School is not out yet for the summer, but some things have already started shutting down.
The media center, whose plethora of books was once accessible to students, has recently been closed, and according to several CCHS staff members, will remain out of order for the rest of the school year.
Currently, the CCHS media center is closed due to the need for testing proctors. According to Test Coordinator Melissa Megna, the current media clerk, Rosemane Rempart, is assisting with test proctoring. But, Megna posits that after the testing season is over, the media center will remain closed, as the books inside the media center must be scrutinized.
“I was speaking to Ms.Megna, who is also the teacher, that is over the media center, and she said that because of the new legislation surrounding how books need to be scrutinized now, they’re gonna have to close the media center,” ESE Support Facilitator Michele Kitman said. “She has to set up a committee, and the committee has to review every book, according to the checklist for the state, and they need to determine whether they keep it and if they have to put it in a locked room.”
Books deemed inappropriate and put in a secure environment will be more difficult for students to access; according to several sources, a student must acquire parent permission before getting their hands on one of these locked books.
These new, stricter rules surrounding book access in school can be attributed to recent legislation in the state of Florida.
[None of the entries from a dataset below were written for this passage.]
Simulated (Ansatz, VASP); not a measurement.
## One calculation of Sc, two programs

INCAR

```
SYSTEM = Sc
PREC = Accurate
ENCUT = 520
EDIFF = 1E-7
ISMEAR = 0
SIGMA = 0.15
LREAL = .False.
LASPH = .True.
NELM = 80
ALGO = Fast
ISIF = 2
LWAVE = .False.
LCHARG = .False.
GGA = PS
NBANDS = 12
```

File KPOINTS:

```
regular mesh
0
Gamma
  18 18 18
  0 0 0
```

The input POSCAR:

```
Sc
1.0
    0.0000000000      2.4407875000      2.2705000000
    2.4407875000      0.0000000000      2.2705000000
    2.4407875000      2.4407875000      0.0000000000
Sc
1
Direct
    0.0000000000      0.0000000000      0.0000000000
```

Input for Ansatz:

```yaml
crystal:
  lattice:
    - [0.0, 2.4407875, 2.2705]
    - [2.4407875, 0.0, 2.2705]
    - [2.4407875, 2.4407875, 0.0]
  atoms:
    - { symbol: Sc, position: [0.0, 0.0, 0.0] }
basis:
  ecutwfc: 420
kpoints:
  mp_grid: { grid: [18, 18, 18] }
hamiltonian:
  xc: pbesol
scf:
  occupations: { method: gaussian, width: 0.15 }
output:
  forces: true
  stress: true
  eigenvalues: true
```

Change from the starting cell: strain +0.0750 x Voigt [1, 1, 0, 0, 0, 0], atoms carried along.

In late April, Governor Ron DeSantis signed into law the Stop the Wrongs to Our Kids and Employees (WOKE) Act, which restricts what texts a school can have concerning race, as it is aimed at avoiding the teaching of Critical Race Theory (CRT). There has been an increase in rejections of textbooks by the Florida Department of Education following this law; according to their press release, 41% of books submitted to the adopted list were struck down due to inclusion of CRT or other prohibited material.
But, the Stop WOKE Act isn’t the only piece of legislation that is affecting books in schools. Recently signed into law, House Bill (HB) 1487 allows parents and community members to have more control over books taught in schools and kept in their media centers. It requires the establishment of a system where people can contest the usage of books in a school if they believe it violates standards stated in the Florida Statutes or other Florida laws.
Additionally, Senate Bill (SB) 1300 requires that school media centers publicize their procedures for selecting material for media centers and forces elementary school media centers to disclose a registry of their contents to the public.
CCHS is not the only school struggling with possible book bans. Throughout the state, schools have had books pulled from the shelves of media centers. In fact, according to research done by free-expression organization PEN America over the last year, Florida has the third highest number of incidences of school book bans in all 50 states; it is only outbanned by Texas and Pennsylvania.
The prospect of having book access denied or removed is highly controversial among CCHS staff and students.
“I think any type of censorship unless it’s something that’s brutally offensive should kind of be steered away from and let people make their own opinions about things,” Language Arts teacher Wendy Schauben said. “Pulling books because we assume they might offend someone or teach someone some kind of ethos kind of assumes that people are that shapeable and they’re not.”
Beyond the concept of censorship, many are afraid of the implications of books being pulled from media centers. Since the passage of HB 1487, there have been many instances of complaints being filed against books that address things like LGBTQ+ identities and relationships, as well as racism and the experiences of people of color. Some believe that the law could be used to squash alternative narratives and viewpoints.
“This restriction harms the fostering of a love of reading in students and hinders accessibility. I am lucky to be able to have a public library card and a ride to said library, but not everyone has the same luxury,” sophomore Giovanna Dellaria said. “An open library in schools allows access to a plethora of books and the only time out of a student’s day is a few minutes to walk down and back. In our high school, a student would only need their school ID to check out a book. By closing the school library to scour every book for content the government deems inappropriate, resources are taken away from those who may not have access to them otherwise. When these libraries are reopened, they will be wiped clean of anything that differs from the cis, straight, white norm. Children will no longer be able to see themselves represented in a story, much less access that story in the first place, and that is truly terrible.”